1204: Sack of Constantinople - Western and Eastern Europe.
1204 CE the unthinkable happened and Constantinople, after nine centuries of withstanding all comers, was brutally sacked. Even more startling was the fact that the perpetrators were not any of the traditional enemies of the Byzantine Empire: the armies of Islam, the Bulgars, Hungarians, or Serbs, but the western Christian army of the Fourth Crusade. Finally, the mutual suspicion and distrust that had existed for centuries between the western and eastern states and churches had blown up into full-scale warfare. With the fall of the city, many of its religious icons, relics, and artworks were spirited away and the Byzantine Empire was divided up between Venice and its allies. The empire would rise again from the ashes but never again could Constantinople claim to be the greatest, richest, and most artistically vibrant city in the world.
The Byzantines, with their capital at Constantinople founded by Roman emperor Constantine I in 324 CE, saw themselves as the defenders of Christendom, the beacon which shone out across the Mediterranean and central Asia, hosts to the holiest city outside Jerusalem, and the rock which stood against the tide of Islam sweeping in from the east.

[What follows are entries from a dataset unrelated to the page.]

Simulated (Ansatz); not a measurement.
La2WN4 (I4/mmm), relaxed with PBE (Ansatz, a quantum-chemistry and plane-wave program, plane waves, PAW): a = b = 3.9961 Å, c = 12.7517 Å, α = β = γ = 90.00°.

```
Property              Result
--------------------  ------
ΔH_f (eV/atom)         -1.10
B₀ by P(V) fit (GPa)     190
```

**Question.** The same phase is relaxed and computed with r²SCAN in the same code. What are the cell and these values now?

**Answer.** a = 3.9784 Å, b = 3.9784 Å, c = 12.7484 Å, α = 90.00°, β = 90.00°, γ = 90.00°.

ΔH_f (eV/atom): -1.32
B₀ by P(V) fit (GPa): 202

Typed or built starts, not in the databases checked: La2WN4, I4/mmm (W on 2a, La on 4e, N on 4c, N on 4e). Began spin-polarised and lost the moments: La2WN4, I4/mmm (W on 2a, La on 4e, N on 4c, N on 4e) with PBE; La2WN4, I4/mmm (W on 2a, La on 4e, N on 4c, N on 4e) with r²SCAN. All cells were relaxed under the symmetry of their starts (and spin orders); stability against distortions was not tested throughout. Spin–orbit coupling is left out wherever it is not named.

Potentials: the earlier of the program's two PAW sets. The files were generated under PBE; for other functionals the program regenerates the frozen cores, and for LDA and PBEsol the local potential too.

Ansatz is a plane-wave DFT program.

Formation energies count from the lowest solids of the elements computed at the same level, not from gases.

The Fourth Crusade was launched by Pope Innocent III (r. 1198-1216 CE) in 1202 CE with the principal intention of reclaiming Jerusalem for Christendom after its fall in 1187 CE to Saladin, Sultan of Egypt (r. 1169-1193 CE).
The Attack on Constantinople
On 12 April 1204, was the day of final attack of the Crusaders on the weaker sea walls of the harbour and targeted two towers in particular by lashing their ships together and ramming them repeatedly. Initially, the defenders held on, but eventually, the attackers forced their way through on both the sea side and the land side when the Franks finally battered down one of the city gates. The Crusaders were into the city and carnage followed.
citizens were raped & massacred, buildings were torched & churches desecrated. Emperor Alexios fled to Thrace, and three days of looting followed.
Looting the City
Robert de Clari, a lesser knight of the Crusader army, wrote an interesting account of the Crusade with invaluable descriptions of Constantinople’s monuments and religious relics. Another record, this time by an author closer to the leadership, was compiled by Geoffrey de Villehardouin, the Marshal of Champagne. Villehardouin wrote his Conquest of Constantinople almost as a defence of the Crusaders' actions, and so the work is heavily biased, portraying the Byzantines as a shifty lot who only got their comeuppance. Finally, the Byzantine historian Niketas Choniates gives a vivid eyewitness account of the destruction and looting of the city in his Historia.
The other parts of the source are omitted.